FIG. 9 is a sectional schematic illustration of a fourth embodiment of the subject invention, whereby a single media delivery tube using baffles directs the abrasive media through the opening of the branch outlet;

FIG. 10 illustrates a cross-sectional view along arrows X—X in FIG. 9;

FIG. 11 is a sectional schematic illustration of an arrangement similar to that in FIG. 9, but with the media delivery tube introduced from an opposite end of the passageway;

FIG. 12 is a cross-sectional view along arrows XII—XII in FIG. 11; and

FIG. 13 is a perspective view of the media delivery tube illustrated in FIGS. 9–12.

DETAILED DESCRIPTION OF THE PREFERRED EMBODIMENTS

Unlike methods used in the past, the method according to each embodiment of the subject invention in each instance introduces flowable abrasive media 45 within the passageway 11 through the use of at least one media delivery tube 100.

As previously mentioned, the abrasive media 45 may be a semi-solid media, a liquid, or an oil-based media.

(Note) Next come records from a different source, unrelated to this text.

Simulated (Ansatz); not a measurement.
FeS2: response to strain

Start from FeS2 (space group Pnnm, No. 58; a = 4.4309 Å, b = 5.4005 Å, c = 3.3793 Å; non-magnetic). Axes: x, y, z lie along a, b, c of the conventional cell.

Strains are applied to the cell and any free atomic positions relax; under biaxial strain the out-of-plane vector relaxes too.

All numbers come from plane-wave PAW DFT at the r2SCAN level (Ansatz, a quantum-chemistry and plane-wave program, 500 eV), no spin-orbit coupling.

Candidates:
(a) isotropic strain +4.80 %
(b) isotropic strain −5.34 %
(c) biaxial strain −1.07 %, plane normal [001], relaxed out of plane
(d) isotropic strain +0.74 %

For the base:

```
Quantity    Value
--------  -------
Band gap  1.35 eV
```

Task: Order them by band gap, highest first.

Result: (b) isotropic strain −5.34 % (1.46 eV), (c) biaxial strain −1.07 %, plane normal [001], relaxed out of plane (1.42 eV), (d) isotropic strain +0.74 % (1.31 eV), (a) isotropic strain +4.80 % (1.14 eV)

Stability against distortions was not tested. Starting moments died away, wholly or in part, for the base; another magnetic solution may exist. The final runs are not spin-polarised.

FIG. 4 illustrates a body 10 similar to that in FIG. 1, wherein the body 10 has a wall 25 with an inner surface 40 along a passageway 11 and at least one branch outlet 15 defined by an opening 20 extending through the wall 25. In a first embodiment, the subject invention is directed to a method and apparatus of abrading the inner surface 40 at an intersection region 37 defined by the intersection of the periphery 35 of the opening 20 at the wall 25.

The media delivery tube 100 has an inlet 105 and an outlet 110. The media delivery tube 100 is positioned within the passageway 11 such that the outlet 110 is proximate to the periphery 35 of the opening 20 to be processed.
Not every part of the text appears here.